If the string API is to be revised, I would like to suggest that
consideration be given to having a single string vtable, merging
the current encoding and chartype structures into a single one.
This removes one pointer from each string header, and allows
a single parameter to be used instead of two for transcode, etc.
Also, the IO system will need to have a mechanism for specifying
the character set used by files; this again could then be a single
value.
I do not believe that the two existing parameters are orthogonal,
so the number of charset (or whatever) entities would be less than
the cross product. e.g. the existing 2 chartypes x 4 encodings
would really only require 4 charsets.
I actually implemented this change some time ago as part of my
'African Grey' variant; an extract from my charset.h appears below.
The get_unicode and put_unicode entries combine the get and put
operations with transcoding; this simplifies the transcode operation
significantly. find_substring was an experimental feature that simply
replaced the two calls to skip_forward used by string_substr; it also
implemented the optimisation for single-byte encodings that has
subsequently been catered for by specific code in string_substr.

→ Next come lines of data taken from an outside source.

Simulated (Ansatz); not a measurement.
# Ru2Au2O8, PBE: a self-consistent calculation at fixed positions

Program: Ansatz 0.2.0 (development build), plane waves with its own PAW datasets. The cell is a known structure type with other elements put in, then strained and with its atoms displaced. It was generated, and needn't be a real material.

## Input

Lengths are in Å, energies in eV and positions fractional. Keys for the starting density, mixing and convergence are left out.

----------------------------------------------------------------------------
--------------
enum {
enum_charset_usascii,
enum_charset_utf8,
enum_charset_utf16,
enum_charset_utf32,
enum_charset_MAX
};
struct parrot_charset_t {
INTVAL index;
const char *name;
Parrot_UInt max_bytes;
Parrot_UInt(*length) (const void *ptr, Parrot_UInt bytes);
const void *(*skip_forward) (const void *ptr, Parrot_UInt n);
const void *(*skip_backward) (const void *ptr, Parrot_UInt n);
Parrot_UInt(*get) (const void *ptr);
Parrot_UInt(*get_unicode) (const void *ptr);
void *(*put) (void *ptr, Parrot_UInt c);
void *(*put_unicode) (void *ptr, Parrot_UInt c);
Parrot_Int(*is_digit)(Parrot_UInt c);
Parrot_Int(*get_digit)(Parrot_UInt c);
void (*find_substring)(const void *ptr, Parrot_UInt *start,
Parrot_UInt *length);
};
----------------------------------------------------------------------------
--------------
--
Peter Gibbs
EmKel Systems